Webmaster's update August 2008. 

While I personally feel that there is some validity to this particular information I would be remiss not to point out the sensationalistic headline. Science has not wrecked a good ghost story, but in this case someone has put forth a possible explanation for a very specific location, and event.There is very little if any science involved.

My problems with it are the very small almost non-existent sample size, and the mistaken description of ghosts being perceived as wraith-like in appearance, which statistics show is not how the majority of ghost sightings are described. In fact the majority are described as solid and indistinguishable from people until they do something odd such as vanish.  You really only find  wraith-like descriptions in folklore, fantasy fiction, and of course Hollywood films.

Questions that should have been asked were how long was the blade in place, was it present, including the fan during all reported hauntings? Was this the only report of a haunting, and if so could other factors also prompt his possible hallucinations? Was the circumstances replicated in order to see if another hallucination could be produced? 

Too many questions, an overly sensationalised headline, and an interesting more...and not really science. 

Sue Darroch

Science wrecks a good ghost story

Hello and thanks for coming to this page. I'd like to say that this came from an Australian newspaper and online zine called "The Age" which was online as of June 1999. Their mail server, for some reason, has been bouncing my mail back to me so I was unable to get the permission to post this article.

Again, I apologize for putting it up but this is a very good and important article to people interested in researching ghosts and hauntings, I've left it up anyway. I truly hope that the folks at "The Age" do not mind me having this article online and I certainly hope that those who've sought it out find it useful.

Science wrecks a good ghost story


Ghosts may have a scientific explanation after all _ and it is not all in the mind. New research into a real-life haunting has revealed that all the classic signs of ghosts can be explained as the result of very low frequency sound waves trapped inside buildings.

Capable of being triggered by nothing more than the wind passing over walls, the sound waves cannot be heard. But scientific tests have revealed that they have effects on the human body that can account for the wraith-like appearance of ghosts and even the feelings of cold and terror that accompany them.

The explanation emerged after a chance discovery by a university academic who found himself involved in a haunting in a laboratory. AE One night as Vic Tandy worked alone he began sweating despite feeling cold and then he noticed a figure in the room. ``The hair was standing up on the back of my neck _ I was terrified.''

The explanation emerged the following morning. Mr Tandy, a fencing enthusiast, had left a foil clamped in a vice. ``When I returned, I noticed that the free end of the blade was frantically vibrating up and down.''

A trained engineer, he realised that the blade might be receiving energy from very low frequency sound waves filling the laboratory _ so low that they could not be heard.

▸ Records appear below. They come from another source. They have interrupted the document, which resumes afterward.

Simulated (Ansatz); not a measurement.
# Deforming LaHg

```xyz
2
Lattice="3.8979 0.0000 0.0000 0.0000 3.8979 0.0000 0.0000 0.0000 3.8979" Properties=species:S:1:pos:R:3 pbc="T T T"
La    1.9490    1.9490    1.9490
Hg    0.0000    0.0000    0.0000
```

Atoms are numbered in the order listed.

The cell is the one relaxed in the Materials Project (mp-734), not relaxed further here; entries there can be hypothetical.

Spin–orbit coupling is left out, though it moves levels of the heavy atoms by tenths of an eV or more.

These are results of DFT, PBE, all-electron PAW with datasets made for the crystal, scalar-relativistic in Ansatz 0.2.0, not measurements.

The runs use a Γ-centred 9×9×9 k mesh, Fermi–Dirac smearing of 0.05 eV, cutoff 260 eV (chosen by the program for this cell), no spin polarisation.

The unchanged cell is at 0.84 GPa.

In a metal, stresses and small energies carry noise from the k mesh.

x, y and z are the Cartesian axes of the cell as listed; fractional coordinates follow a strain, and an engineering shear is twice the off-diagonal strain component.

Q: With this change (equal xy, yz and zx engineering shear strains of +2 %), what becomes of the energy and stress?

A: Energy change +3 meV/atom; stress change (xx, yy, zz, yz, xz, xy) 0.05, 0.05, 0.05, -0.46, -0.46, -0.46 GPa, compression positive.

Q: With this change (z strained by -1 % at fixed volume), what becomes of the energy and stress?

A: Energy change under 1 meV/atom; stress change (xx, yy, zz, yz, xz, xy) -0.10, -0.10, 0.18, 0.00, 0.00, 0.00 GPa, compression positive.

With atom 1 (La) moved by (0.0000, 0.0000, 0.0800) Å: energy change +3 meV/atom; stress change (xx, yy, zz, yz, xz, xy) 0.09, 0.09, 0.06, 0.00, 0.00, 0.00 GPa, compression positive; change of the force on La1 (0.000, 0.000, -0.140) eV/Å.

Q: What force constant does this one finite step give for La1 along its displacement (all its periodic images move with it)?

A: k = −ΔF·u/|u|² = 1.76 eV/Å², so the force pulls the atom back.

Tests duly revealed the existence of a ``standing wave'' trapped in the lab which reached a peak in intensity next to his desk. ``It turned out to be caused by a new extraction fan ... When the fan's mounting was altered, the ghost left with the standing wave.''

Working with Dr Tony Lawrence of the university's school of health, he has now discovered the significance of this rate of vibration. In research published in the latest issue of the Journal of the Society for Psychical Research they reveal that ``infra-sound'' around this frequency has been linked to a whole host of physiological effects _ including breathlessness, shivering and feelings of fear.

While acoustic experts have known about the health effects of infra-sound, until now no one has made the link to ghosts. Mr Tandy said that he has since come across two more ``hauntings'' where low-frequency sound may be to blame.